In the following code, method m(&muf self) -> &Self returns an immutable reference which is bind to _b. So when a.m(); borrows a for the second time, the borrow checker should fail because a is borrowed both mutable and immutable. But the error message I get is error[E0499]: cannot borrow a as mutable more than once at a time.
struct A;
impl A {
fn m(&mut self) -> &Self {
self
}
}
fn main() {
let mut a = A {};
let _b = a.m();
a.m(); // cannot borrow `a` as mutable more than once at a time
}
Error message
error[E0499]: cannot borrow `a` as mutable more than once at a time
--> src/main.rs:12:5
|
11 | let _b = a.m();
| - first mutable borrow occurs here
12 | a.m();
| ^ second mutable borrow occurs here
13 | }
| - first borrow ends here
No, the error is correct. When you call a.m(), you are mutably borrowing a. That m returns an immutable borrow is irrelevant: the function needed a mutable borrow to construct that immutable borrow, so as long as the returned borrow is active, so is that initial mutable borrow.

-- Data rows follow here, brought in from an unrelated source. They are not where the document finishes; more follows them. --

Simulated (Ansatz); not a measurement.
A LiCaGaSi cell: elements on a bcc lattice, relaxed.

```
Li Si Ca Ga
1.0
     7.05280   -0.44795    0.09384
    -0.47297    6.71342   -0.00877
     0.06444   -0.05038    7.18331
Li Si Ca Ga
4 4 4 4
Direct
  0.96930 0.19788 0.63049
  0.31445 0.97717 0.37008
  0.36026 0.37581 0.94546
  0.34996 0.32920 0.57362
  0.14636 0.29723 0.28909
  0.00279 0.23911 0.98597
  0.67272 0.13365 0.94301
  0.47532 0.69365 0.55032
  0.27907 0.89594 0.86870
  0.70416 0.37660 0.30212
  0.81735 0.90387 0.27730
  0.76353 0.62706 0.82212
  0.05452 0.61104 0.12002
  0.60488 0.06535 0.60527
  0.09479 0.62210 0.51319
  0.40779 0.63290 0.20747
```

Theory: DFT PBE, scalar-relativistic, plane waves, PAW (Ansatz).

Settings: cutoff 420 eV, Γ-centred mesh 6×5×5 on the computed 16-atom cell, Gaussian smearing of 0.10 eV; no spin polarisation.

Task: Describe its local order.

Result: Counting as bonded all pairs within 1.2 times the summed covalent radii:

My understanding is that borrow ends when the reference goes out of scope. I guess return somehow extends the scope (?) so the mutable borrow ends only afte _b goes out of scope?
The immutable reference you return is derived from the mutable reference; for the purposes of borrow checking, the mutable borrow cannot end before the immutable one does.
Besides which, the scope of the mutable reference begins and ends in main, not in A::m. Irrespective of the return type, a borrow passed into a function must survive that function.
I don’t know what to point you to, but there’s nothing special going on here. A method is just a function in a dress. If a function needs a borrow, that borrow has to be constructed before you call the function, you pass it to the function, and then it goes out of scope in the caller at some point in the future.
As for your second post, it works because you don’t store the result of a.m(); the mutable borrow can end immediately.
Nnnnnnnyesno. First of all, something goes "out of scope" at the end of the defining scope, nowhere else. When a borrow ends is a different concern.
Borrows either end immediately, or when they go out of scope. ...unless you're using a nightly compiler with non-linear lifetimes enabled, in which case the answer is "whenever the compiler believes it can get away with ending it (possibly before going out of scope), which might be when you want it to, or might not, who knows, it's still under development, have a cookie".
The point being that this is equal to the following pseudocode
fn main() {
let mut a = A {};
A::m(&'outer_scope mut ('outer_scope a)); // <- mutable borrow valid for local scope
// (a is attributed a lifetime for clarity)
// !! borrow is MOVED into the method!
// <- mutable borrow is dropped by method; a new borrow can be created
{
let b: &'inner_scope A = A::m(&'inner_scope mut ('outer_scope a));
// <- mutable borrow with a lifetime valid for scope of b!
// !! The borrow is moved into the method as well
// <- `&mut A` is re-borrowed as `&A`, which means `&mut A` is still 'alive'
// => WHERE 'outer_scope: 'inner_scope
} // <- Scope closed, so b is dropped. Transitively the `&mut A` borrow
// is dropped as well
}
Keep in mind that &mut T and &T are actual types holding a value [the pointer], which differ from T itself. When you create a borrow, it's moved to the places where you use it.
Working with &T types (AKA immutable borrows) is not difficult since they implement Copy. Immutable borrows can thus be freely used since the compiler will automatically call clone when necessary. &mut T do NOT implement Copy to prevent aliasing. This is why you need your previous mutable borrow to be dropped before you can create a new one.